The Pacific: Taking Aim at Hanks’ Yanks
In The Pacific, Tom Hanks is wrong to portray the war against Japan as a war of "terror and racism". In fact, the Marines who fought through the Pacific, island by island, quickly learned respect for Japanese soldiers.
How many, one wonders, are following the 10-part dramatization of the Pacific war against Japan, whose 9th episode airs Sunday at 9 p.m.? In its review of the Stephen Spielberg/Tom Hanks co-production, Britain’s Spectator magazine opines that men and women see the movie differently.
To women, it’s the same battle scenes in every episode, with indistinguishable men in olive drab clothing, shooting at night and is both impersonal and boring. On the other hand, while men view it on edge, and think but for the grace of circumstances it could be them out there.

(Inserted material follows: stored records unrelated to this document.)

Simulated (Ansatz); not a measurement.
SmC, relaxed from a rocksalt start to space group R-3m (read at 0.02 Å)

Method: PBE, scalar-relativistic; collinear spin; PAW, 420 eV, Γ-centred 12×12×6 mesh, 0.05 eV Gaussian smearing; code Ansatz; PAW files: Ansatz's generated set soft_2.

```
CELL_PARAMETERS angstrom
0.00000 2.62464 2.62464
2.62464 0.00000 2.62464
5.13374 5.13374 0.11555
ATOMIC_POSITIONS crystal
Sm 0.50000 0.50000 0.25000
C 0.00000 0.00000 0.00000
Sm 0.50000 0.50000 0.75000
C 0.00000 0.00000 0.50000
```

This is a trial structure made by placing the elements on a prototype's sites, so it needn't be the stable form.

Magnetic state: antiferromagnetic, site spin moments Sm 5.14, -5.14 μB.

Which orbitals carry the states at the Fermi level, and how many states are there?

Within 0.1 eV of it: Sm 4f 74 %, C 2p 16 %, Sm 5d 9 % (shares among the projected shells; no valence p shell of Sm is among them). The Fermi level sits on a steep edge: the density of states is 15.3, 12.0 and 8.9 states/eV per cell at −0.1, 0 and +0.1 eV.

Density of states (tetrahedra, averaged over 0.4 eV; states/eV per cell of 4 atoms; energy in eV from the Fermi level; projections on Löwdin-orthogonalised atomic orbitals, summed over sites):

There is some validity in both views.
What is puzzling to some is why Tom Hanks, who starred in Saving Private Ryan and was co-producer of the series Band of Brothers (the truest depiction of WWII ever made), seems to think the war against Japan was about “racism” – as he seems to think the present war in Afghanistan is about.
In different interviews, Hanks has called the Pacific a war of “terror and racism.” He adds: “Back in World War II we viewed the Japanese as ‘yellow, slant-eyed dogs’ that believed in different gods. They were out to kill us because our way of living was different. We, in turn, wanted to annihilate them because they were different. Does that sound familiar . . . to what’s going on today.”
Tom Hanks has got it wrong. Heck, he wasn’t born until 11 years after WWII and has no memory of it. It wasn’t because the Japanese were “different” that our side sought to “annihilate” them, but because they wouldn’t surrender and fought to the death.
And they attacked us first, remember.
Recalling popular slurs against an enemy in war isn’t necessarily racism. In WWI and II, Germans were variously called Jerry, Fritz, Krauts, Square Heads, but no soldier who ever fought them didn’t respect them as soldiers.
In the Korean war, our soldiers called the enemy “Gooks,” but respected their courage and discipline, and never underestimated their resolve.
It could be argued more than any other factor, the Pacific war changed America’s generalized view that the Japanese might be inferior - good imitators and copiers of American toys and technology, but intellectually and culturally inferior.
The Marines who fought through the Pacific, island by island, quickly learned respect for Japanese soldiers – whose zeal they probably didn’t understand, but also didn’t belittle. In Singapore and the Burma campaign, the British learned the folly of under-estimating the Japanese.
At war’s end, General Douglas MacArthur, was imposed as America’s emperor on a defeated Japan. He probably understood the Japanese mentality better than anyone, and contributed immensely to the peaceful reconstruction of Japan as a nation friendly to, and in harmony with, Western methods and values.
Tom Hanks and others err by assuming slang descriptions of an enemy reflect prejudices and racism. Overt racism is seen more in deeds than in words – or should be.
The Pacific series, isn’t as effective as Band of Brothers, but then it depicts a different, more difficult war against a fanatic enemy that preferred death to surrender.
At Tarawa, 12,000 attacking Marines suffered 3,000 casualties, and of 4,500 Japanese defenders, only 17 survived. At Iwo Jima some 6,800 Americans were killed, as were 20,000 of 21,000 Japanese defenders. At Peleliu the U.S. lost 10,000 while only 300 of 12,000 Japanese defenders survived; At Okinawa, 40,000 Americans were killed, 60,000 wounded. Of 115,000 Japanese defenders, only 7,500 survived.
These statistics alone give an idea of what sort of a war the Pacific was.